Steps on the Long and Winding Road
July 31st, the date of my last post, seems so very long ago. I’m not sure how I got to my present state from John Michael Greer’s posts that I mentioned in my last post, but here goes the journey as I recall it. Perhaps Greer mentioned the potlach ceremony of the Pacific Northwest Coast Indians, perhaps he didn’t. Somehow, I was motivated to buy Dancing in the Streets: A History of Collective Joy, by Barbara Ehrenreich. That proved to be a most fascinating read, because her thesis is that all societies are hierarchical and that “hierarchy is antagonistic to the festive and ecstatic tradition.” The last chapter of her book was published, prior to its release, in the on-line magazine In These Times. While I don’t completely agree with Erhenreich, she is definitely on the right track, I think. Lots to chew on.
From Ehrenreich, I moved on to David Abram’s The Spell of the Sensuous, which I bought some years ago but never got around to reading. Abram’s thesis is that the invention of the alphabet by the ancient Hebrews and the subsequent modification of it by the ancient Greeks, who included the letters for vowels in their alphabet, led to the destruction of the oral cultures that had served humans so well for hundreds of thousands of years. This invention, which took hundreds of years to spread and become wide-spread, destroyed the storytelling oral culture’s way of relating to nature. The alphabet led to increasingly abstract ways of viewing nature and can be seen as the meaning of the story of Adam and Eve’s eviction from the Garden of Eden. More fascinating ideas to chew upon.
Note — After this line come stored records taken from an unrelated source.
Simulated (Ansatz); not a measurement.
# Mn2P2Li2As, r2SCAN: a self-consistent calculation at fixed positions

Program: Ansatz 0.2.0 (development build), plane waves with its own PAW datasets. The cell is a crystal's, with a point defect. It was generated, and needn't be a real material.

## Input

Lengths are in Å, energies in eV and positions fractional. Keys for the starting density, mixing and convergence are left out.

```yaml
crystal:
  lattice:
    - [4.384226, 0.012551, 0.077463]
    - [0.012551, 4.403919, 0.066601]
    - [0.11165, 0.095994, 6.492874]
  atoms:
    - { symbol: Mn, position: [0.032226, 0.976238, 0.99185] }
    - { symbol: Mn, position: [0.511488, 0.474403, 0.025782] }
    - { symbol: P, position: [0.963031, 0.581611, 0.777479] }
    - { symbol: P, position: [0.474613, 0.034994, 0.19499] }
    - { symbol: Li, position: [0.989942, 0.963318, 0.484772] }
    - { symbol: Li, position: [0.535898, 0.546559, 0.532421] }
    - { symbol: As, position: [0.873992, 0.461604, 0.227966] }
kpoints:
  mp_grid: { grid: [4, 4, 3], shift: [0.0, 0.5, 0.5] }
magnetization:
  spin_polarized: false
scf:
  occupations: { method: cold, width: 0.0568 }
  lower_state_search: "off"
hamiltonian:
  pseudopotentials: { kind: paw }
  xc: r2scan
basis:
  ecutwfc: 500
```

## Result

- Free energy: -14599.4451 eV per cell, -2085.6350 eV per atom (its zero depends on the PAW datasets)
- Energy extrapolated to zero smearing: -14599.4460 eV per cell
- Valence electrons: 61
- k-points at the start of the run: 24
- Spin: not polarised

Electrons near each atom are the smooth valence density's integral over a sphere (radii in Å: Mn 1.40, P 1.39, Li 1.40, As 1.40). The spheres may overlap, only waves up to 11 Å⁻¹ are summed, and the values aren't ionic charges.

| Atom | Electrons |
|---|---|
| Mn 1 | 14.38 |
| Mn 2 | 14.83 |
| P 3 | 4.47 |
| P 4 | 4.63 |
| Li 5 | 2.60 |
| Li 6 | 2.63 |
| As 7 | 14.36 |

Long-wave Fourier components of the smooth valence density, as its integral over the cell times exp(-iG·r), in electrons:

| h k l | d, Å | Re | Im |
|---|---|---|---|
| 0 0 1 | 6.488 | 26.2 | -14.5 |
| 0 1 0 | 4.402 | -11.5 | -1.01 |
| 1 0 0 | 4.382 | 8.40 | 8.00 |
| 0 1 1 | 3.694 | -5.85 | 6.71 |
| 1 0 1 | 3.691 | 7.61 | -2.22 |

Now, I’m reading Lewis Hyde’s The Gift, which is about gift economies and their relationship to artists and the art that they create.
I’m completely and utterly disenchanted with the political system in this country and want nothing more to do with its lies and corruption. I have nothing but contempt for both Obama and Romney and all of their hangers-on. They are servants of Wall Street and will do nothing to solve the enormous problems that are facing us. My hope lies with personal initiatives at the local level. I see no White Knights on the horizon coming to rescue us from our predicament. The sooner we realize that our future is in our hands and that the political class is our enemy, the better off we all will be. Permaculturalists, anarchists, resiliency and transition people, and those who are working to promote the gift economy are where my hope lies – it does not lie in legislative bodies.